From 1da5b7d1e7eaf62cc9a2089b902f97ae25fa1c24 Mon Sep 17 00:00:00 2001
From: Kevin Pouget <kpouget@redhat.com>
Date: Mon, 4 May 2026 13:34:52 +0200
Subject: [PATCH 31/33] [fournos_launcher] orchestration: signal handlers

---
 projects/fournos_launcher/orchestration/job_management.py | 2 ++
 projects/fournos_launcher/orchestration/submit.py         | 5 +++--
 2 files changed, 5 insertions(+), 2 deletions(-)

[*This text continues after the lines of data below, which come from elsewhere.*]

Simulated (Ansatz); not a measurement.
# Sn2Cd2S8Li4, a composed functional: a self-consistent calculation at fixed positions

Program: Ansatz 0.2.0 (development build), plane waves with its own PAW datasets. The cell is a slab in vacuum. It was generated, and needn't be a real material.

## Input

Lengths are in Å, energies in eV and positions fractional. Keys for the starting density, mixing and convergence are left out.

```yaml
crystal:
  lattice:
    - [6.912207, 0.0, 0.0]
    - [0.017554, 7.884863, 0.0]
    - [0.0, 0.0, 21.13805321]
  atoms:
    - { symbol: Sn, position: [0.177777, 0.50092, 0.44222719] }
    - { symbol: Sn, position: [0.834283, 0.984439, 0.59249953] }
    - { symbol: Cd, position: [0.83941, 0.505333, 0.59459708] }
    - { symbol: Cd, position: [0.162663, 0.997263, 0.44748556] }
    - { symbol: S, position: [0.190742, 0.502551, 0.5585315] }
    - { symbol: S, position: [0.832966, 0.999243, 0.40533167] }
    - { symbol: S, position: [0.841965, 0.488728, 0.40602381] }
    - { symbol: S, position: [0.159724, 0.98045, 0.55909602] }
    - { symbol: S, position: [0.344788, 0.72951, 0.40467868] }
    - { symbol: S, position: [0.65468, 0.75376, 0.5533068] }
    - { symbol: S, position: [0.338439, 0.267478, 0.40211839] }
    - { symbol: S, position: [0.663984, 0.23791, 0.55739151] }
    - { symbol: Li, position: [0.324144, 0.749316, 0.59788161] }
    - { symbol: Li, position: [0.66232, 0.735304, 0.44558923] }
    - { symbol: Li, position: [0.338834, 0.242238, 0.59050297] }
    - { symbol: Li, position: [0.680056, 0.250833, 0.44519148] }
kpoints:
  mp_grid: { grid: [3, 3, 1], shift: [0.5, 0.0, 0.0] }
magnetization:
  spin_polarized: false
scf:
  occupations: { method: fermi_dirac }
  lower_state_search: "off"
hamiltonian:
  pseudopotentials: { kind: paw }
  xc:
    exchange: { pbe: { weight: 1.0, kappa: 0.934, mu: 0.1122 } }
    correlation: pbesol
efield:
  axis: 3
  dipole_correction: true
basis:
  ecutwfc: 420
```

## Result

diff --git a/projects/fournos_launcher/orchestration/job_management.py b/projects/fournos_launcher/orchestration/job_management.py
index 82631b18..a82fe7b9 100644
--- a/projects/fournos_launcher/orchestration/job_management.py
+++ b/projects/fournos_launcher/orchestration/job_management.py
@@ -69,6 +69,7 @@ def shutdown_running_fjobs():
 
     except Exception as e:
         logger.error(f"Exception while shutting down FournosJobs: {e}")
+        raise
 
 
 def shutdown_fjobs_on_interrupt():
@@ -81,3 +82,4 @@ def shutdown_fjobs_on_interrupt():
         shutdown_running_fjobs()
     except Exception as e:
         logger.error(f"Failed to shutdown FournosJobs: {e}")
+        raise
diff --git a/projects/fournos_launcher/orchestration/submit.py b/projects/fournos_launcher/orchestration/submit.py
index 203094d9..2611f343 100644
--- a/projects/fournos_launcher/orchestration/submit.py
+++ b/projects/fournos_launcher/orchestration/submit.py
@@ -2,6 +2,7 @@
 import os
 import pathlib
 import signal
+import sys
 import threading
 import traceback
 from datetime import datetime
@@ -24,7 +25,7 @@ def _signal_handler_sigint(sig, frame):
     print("\n🚫 FOURNOS launcher received SIGINT - shutting down jobs...")
     env.reset_artifact_dir()
     job_management.shutdown_fjobs_on_interrupt()
-    # Don't call sys.exit here - let the original handler handle it
+    sys.exit(137)
 
 
 def _signal_handler_sigterm(sig, frame):
@@ -32,7 +33,7 @@ def _signal_handler_sigterm(sig, frame):
     print("\n🛑 FOURNOS launcher received SIGTERM - shutting down jobs...")
     env.reset_artifact_dir()
     job_management.shutdown_fjobs_on_interrupt()
-    # Don't call sys.exit here - let the original handler handle it
+    sys.exit(143)
 
 
 def _setup_signal_handlers():

From 77fe4472b9b592f06cb13af82aefa0c608e96d95 Mon Sep 17 00:00:00 2001
From: Kevin Pouget <kpouget@redhat.com>
Date: Mon, 4 May 2026 13:52:46 +0200
Subject: [PATCH 32/33] [core] dsl: runtime: use a thread safe logging

---
 projects/core/dsl/runtime.py | 50 +++++++++++++++++++++++++++++-------
 1 file changed, 41 insertions(+), 9 deletions(-)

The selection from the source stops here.